What does insurrection look like? William Alvarez watched it begin slowly in Venezuela, with a dictator stifling the press.
While Claudia Lach, as a teenager growing up in Argentina would hide the covers of books that could get her detained for having what some in power considered “subversive material.” Ultimately both agree: what insurrection looks like is storming the Capital to stop an election from being certified when your candidate doesn’t win.

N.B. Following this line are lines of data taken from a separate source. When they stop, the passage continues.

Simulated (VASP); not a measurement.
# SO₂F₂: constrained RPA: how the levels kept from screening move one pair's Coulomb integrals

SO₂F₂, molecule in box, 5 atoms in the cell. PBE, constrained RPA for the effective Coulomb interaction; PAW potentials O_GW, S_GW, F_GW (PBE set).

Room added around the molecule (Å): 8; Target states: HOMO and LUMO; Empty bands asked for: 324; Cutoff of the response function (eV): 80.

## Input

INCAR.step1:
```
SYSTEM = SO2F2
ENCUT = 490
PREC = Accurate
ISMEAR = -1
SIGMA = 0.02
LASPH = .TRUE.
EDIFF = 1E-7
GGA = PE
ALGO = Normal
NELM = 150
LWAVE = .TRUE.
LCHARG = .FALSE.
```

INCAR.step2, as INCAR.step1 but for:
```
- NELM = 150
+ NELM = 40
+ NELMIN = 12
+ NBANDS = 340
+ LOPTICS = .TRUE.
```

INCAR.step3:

Lach could barely focus last Wednesday. She remembers back to her youth, when people, who were seen as a threat to the regime, disappeared. She lost a very good friend in those days, most of whose family was killed. She called her two sons the night of the attacks on D.C., feeling incredulous.
“This is not what I was hoping for you to experience even as adults in the United States," Lach said she told them. "And I cannot run to you right now and embrace you, but, it is that feeling, ‘Oh my God. This happened here?’ ”
Alvarez has been obsessed with the news for the past week. Watching. Waiting. He too has a family to protect. Like Lach, he thought they wouldn’t have to worry about this type of turmoil, in a country they thought they knew.
“Since last week, I have not been able to stop, I'm cooking for my kids and I'm looking at the phone, and I feel like something can happen at any time," Alvarez said. "Something that I don't expect, something tragic, something terrible is going to happen.”

Tragedy arrived at his front door years ago in Venezuela when a wayward military bullet fatally struck his 21-year-old brother outside his home. The military had been chasing someone else after curfew.
Alvarez’s life is divided in two. Before and after that grief.
“The first thing came to my mind at that time was, 'how is this happening to me?' You know, I couldn't believe that my body's experiencing this pain and this loss," Alvarez said. "So when I came here, I feel, I felt safe. ... I'm in this country with all the differences. There's a lot of welcoming.”
Alvarez, like many, maintains that this attack doesn’t define the United States.
Patricia Montes takes a different view. She’s executive director of Centro Presente, an immigrant rights organization. She grew up watching the news with her father every night, seeing images of unfolding violence in her native Honduras, often by U.S.-backed forces. She bristles at the notion of American exceptionalism.

“If we don't know the history of the U.S. involvement in Latin America and many countries around the planet, we're going to repeat history," Montes said. "We're going to continue seeing the U.S. as the heroes trying to build democracy and that is a fantasy. It's a fantasy, and we need to understand that it is not reality.”
For Montes, it’s ironic that people have been surprised by the insurrection given America’s history of intervening abroad.
But Chevy Vithiananthan was taken aback last week.
“We always looked at the U.S. as the model for democracy, as the model for tolerance to a certain extent," Vithiananthan said, "and the ability to have different views and still get along.”

There’s a threshold his own nation of Sri Lanka crossed when discrimination and intolerance led to violence between ethnic groups. In 1983, a young, militant group known as the Tamil Tigers attacked an army convoy. Thousands died. Whole neighborhoods burned. The war raged for decades. Last week, Vithiananthan was embarrassed talking to friends back home.
“Now, you know, friends back home are telling us, you know, you guys are not much different than us," he said.
Last Wednesday, all agree they witnessed the worst and best of this democracy in one night. Authorities eventually cleared out the mob. The people’s choice was certified.

But what last week revealed was that if we’re not vigilant, it can happen here too, said Ivan Espinoza-Madrigal, executive director of Lawyers For Civil Rights.
“We have seen it. We have lived it. We have heard about this from our elders," said Espinoza-Madrigal. "We are not immune from that, as my mother said, 'We left Central America for this?' ”
For these fragile freedoms, a place that has given each of them so much. A home they would like to protect and preserve for everyone. That’s what democracy looks like.
This segment aired on January 14, 2021.